Certain statements contained in this letter are forward-looking statements within the meaning of federal securities laws. Such forward-looking statements involve known and unknown risks, uncertainties and other matters, including the risks and uncertainties set forth under the heading “Risk Factors” in the Company’s Annual Report on Form 10-K, which may cause the actual results, performance or achievements of Servidyne, Inc. to be materially different from any past or future results, performance, or uncertainties expressed or implied by such forward-looking statements. Servidyne does not undertake to update these forward-looking statements.
In addition, factors relating to general global, national, regional, and local economic conditions, including international political instability, national defense, homeland security, natural disasters, terrorism, employment levels, wage and salary levels, consumer confidence, availability of credit, taxation policies, the Sarbanes-Oxley Act, SEC reporting requirements, fees paid to vendors in order to remain in compliance with the Sarbanes-Oxley Act and SEC requirements, interest rates, capital spending, energy and other utility costs, and inflation could positively or adversely impact the Company and its customers, suppliers, and sources of capital. Any significant adverse impact from these factors could result in material adverse effects on the Company’s results of operations and financial condition.

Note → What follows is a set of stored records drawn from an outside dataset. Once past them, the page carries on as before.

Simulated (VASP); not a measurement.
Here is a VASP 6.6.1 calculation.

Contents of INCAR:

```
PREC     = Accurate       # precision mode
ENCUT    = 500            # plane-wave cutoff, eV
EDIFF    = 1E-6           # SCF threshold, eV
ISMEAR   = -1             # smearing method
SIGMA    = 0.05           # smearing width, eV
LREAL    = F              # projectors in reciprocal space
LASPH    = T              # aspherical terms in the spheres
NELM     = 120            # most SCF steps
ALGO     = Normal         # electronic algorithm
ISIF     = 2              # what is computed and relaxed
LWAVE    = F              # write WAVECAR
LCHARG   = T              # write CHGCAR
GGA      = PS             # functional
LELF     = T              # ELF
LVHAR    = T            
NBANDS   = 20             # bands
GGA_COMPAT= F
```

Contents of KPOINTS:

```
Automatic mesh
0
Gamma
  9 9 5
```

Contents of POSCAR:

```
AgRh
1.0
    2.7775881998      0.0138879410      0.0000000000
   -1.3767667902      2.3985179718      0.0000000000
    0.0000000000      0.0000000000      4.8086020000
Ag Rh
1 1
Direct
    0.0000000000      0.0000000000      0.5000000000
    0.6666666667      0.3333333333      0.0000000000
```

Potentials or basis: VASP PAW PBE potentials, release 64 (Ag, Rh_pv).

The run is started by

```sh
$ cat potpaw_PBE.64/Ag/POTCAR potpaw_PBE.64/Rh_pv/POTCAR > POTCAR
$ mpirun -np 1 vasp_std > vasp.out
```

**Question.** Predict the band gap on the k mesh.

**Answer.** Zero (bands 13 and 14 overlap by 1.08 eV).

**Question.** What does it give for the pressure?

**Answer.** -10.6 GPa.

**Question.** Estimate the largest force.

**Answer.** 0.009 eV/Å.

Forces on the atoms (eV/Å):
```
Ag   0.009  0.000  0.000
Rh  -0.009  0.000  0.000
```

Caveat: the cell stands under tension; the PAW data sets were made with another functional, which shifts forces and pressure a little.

The Company is also at risk for many other matters beyond its control, including, but not limited to: the possible impact, if any, on earnings due to the ultimate disposition of legal proceedings in which the Company may be involved; the potential loss of significant customers; the Company’s future ability to sell or refinance its real estate assets; the possibility of not achieving projected backlog revenues or not realizing earnings from such revenues; the cost and availability of insurance; the ability of the Company to attract and retain key personnel; weather conditions; changes in laws and regulations, including changes in accounting standards, generally accepted accounting principles, and regulatory requirements of the SEC and NASDAQ; overall vacancy rates in the markets where the Company leases retail and office space; overall capital spending trends in the economy; the timing and amount of earnings recognition related to the possible sale of real estate properties held for sale; delays in or cancellations of customers’ orders; inflation; the level and volatility of energy and gasoline prices; the level and volatility of interest rates; the failure of a subcontractor to perform; and the deterioration in the financial stability of an anchor tenant, significant customer, or subcontractor.